The last topic in this chapter is Data parallelism in GPUs. The pages [14] and [18] treat the subject in a very similar way, getting into the diatribes of the massive parallel computer that take places in graphic processors and how are they more focused on data processing, versus control, as other kind of processor. [18] opens openCL and programming models, talking about the platforms, execution and memory models and programming approaches. Then it discusses two implementation from AMD, the Radeon HD5000 and HD6000 series and NVidia GeForce 4000s. Compute Unified Device Architecture (CUDA) is then introduced and described, focusing in threads and programming. [14] is more focused in the different NVidea processor implementations and dedicates more space to stream processors and CUDA architecture, programming and examples.
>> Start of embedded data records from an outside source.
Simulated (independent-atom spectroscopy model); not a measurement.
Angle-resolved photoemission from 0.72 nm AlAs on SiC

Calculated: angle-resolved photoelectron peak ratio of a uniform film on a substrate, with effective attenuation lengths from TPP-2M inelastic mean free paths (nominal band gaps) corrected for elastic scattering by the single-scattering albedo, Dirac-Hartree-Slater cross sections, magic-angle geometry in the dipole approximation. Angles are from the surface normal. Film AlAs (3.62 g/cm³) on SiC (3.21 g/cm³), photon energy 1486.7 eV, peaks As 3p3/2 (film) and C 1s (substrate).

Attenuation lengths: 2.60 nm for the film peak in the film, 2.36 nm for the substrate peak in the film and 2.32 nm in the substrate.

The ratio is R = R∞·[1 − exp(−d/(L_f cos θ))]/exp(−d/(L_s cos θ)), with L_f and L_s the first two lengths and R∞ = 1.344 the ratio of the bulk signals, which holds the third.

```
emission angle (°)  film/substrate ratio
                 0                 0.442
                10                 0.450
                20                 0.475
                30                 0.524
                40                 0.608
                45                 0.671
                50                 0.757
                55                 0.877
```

In this chapter we have also three topics. In the first one, Types of Parallelism, the authors of [23] define the concepts of DOALL, DOACCROSS, DOPIPE, Functional Parallelism and Reduction. Following they introduce synchronization and its mechanisms and describe how they are applied in several architectural examples, that is, IA-64, IA-32, Linux Kernel, CUDA, Power-PC and Cell Broadband Engines (CEB); talking about what techniques every of these examples uses to maintain that synchronization (spin-locks, barriers...).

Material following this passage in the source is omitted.